Canada develops copper cladding for used fuel casks

21 August 2019

Nuclear Waste Management Organisation (NWMO) announced yesterday that it has designed, developed and fabricated a first-of-a-kind system to clad its used fuel containers (UFCs) with copper through an electroplating process. Oakville, Ontario-based NWMO says the copper will prevent corrosion of the steel UFCs, which will eventually be used to contain and isolate Canada’s used nuclear fuel in a deep geological repository. 

NWMO copper clad used fuel container (Image: NWMO)

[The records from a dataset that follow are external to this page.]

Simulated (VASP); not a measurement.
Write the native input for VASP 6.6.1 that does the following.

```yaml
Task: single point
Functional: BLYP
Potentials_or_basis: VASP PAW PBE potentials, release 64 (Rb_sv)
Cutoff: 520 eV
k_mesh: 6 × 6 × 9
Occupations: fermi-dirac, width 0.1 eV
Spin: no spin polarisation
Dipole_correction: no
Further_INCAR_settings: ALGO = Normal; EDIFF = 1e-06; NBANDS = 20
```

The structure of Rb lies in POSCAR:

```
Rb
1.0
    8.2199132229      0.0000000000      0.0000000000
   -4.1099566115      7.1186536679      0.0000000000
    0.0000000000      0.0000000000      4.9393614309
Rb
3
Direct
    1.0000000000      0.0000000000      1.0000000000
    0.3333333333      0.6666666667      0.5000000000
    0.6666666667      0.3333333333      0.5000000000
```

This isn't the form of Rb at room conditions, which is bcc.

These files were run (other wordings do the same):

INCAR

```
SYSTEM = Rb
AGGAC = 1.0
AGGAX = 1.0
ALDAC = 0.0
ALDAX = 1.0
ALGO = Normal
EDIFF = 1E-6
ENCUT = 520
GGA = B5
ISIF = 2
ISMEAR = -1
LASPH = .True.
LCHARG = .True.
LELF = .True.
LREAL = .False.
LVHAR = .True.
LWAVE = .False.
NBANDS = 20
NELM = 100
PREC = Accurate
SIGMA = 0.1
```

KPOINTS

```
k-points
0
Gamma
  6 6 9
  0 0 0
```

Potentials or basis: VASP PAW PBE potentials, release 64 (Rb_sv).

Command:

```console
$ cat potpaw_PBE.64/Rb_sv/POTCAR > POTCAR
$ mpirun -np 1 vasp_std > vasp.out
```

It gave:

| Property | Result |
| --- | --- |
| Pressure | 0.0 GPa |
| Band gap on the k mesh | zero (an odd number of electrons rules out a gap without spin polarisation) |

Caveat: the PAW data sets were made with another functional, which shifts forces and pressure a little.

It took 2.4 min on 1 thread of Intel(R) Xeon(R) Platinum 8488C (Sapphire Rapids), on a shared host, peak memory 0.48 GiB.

The NWMO worked with an industry partner to develop the electroplating technologies. After immersing the used fuel container in the copper-based electroplating solution for about 10 days, copper cladding four to five millimetres thick forms. Although electroplating has been around for at least 100 years, NWMO says it is typically used to make copper pennies, while this is one of the first adaptations of the technology to create thick cladding.

"The Nanovate Testing System tank is purpose-built specifically to coat our used fuel containers with copper," said Derek Wilson, NWMO's chief engineer and vice-president of contract management. "Many factors - such as temperature, chemical solution and surface finish - can affect the outcome. With careful consideration of these factors, we have had success." The innovation is an opportunity for NWMO to share knowledge with used nuclear fuel organisations in other countries such as Japan, Switzerland and the UK, Wilson added.

NWMO said the copper cladded used fuel container is part of its "multiple-barrier system" to ensure safety in a deep geological repository for used nuclear fuel. NWMO is implementing Canada's plan for the safe, long-term management of used nuclear fuel. Ontario Power Generation, NB Power and Hydro-Québec, which founded NWMO in 2002, fund the organisation’s operations, along with Atomic Energy of Canada Limited. NWMO operates on a not-for-profit basis and derives its mandate from the federal Nuclear Fuel Waste Act.